Reputation: 7545
I'm trying to scrape Reddit with Nokogiri, but a single run of this keeps telling me that I'm putting in too many requests.
require 'nokogiri'
require 'open-uri'
url = "https://www.reddit.com/r/all"
redditscrape = Nokogiri::HTML(open(url))
OpenURI::HTTPError: 429 Too Many Requests
Isn't this only one request? If it's not, how do I create sleep intervals for Nokogiri?
Upvotes: 1
Views: 1887
Reputation: 141
The real answer is that you need to set a user-agent.

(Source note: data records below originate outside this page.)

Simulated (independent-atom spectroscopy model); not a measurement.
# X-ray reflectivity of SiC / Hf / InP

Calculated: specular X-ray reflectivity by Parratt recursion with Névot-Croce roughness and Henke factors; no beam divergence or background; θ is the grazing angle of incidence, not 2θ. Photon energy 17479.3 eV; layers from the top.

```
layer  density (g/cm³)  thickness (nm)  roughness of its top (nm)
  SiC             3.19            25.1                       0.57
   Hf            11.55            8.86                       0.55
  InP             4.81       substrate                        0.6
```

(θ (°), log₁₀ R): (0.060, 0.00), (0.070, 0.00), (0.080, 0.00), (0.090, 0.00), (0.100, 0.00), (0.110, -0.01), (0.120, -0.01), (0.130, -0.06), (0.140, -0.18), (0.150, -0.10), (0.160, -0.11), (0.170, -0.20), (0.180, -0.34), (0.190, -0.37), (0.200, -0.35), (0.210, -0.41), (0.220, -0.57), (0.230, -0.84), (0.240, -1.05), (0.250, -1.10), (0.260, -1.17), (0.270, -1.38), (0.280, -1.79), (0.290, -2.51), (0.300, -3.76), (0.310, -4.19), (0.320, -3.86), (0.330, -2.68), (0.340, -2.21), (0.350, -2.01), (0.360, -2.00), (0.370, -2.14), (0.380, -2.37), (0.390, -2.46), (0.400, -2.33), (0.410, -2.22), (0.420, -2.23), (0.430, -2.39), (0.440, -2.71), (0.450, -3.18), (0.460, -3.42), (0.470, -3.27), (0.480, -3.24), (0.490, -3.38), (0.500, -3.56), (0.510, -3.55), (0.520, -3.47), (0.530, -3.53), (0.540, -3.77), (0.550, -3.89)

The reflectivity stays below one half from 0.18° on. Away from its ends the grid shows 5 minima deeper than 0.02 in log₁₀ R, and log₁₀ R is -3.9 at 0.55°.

https://www.reddit.com/r/redditdev/comments/3qbll8/429_too_many_requests/
and
How to set a custom user agent in ruby
This allowed me to use open-uri and nokogiri and avoid the error.
so to summarize:
redditscrape = Nokogiri::HTML(open(url, 'User-Agent' => 'Nooby'))
Upvotes: 4
Reputation: 506
Reddit has an API
You could probably query the API for the particular sub-reddit(s) you want to scrape. Attempting to scrape all of Reddit just seems like a nightmare waiting to happen considering the high volume and the nested comments.
It looks like Reddit is blocking the ability to scrape in favor of using their public API.
Upvotes: 4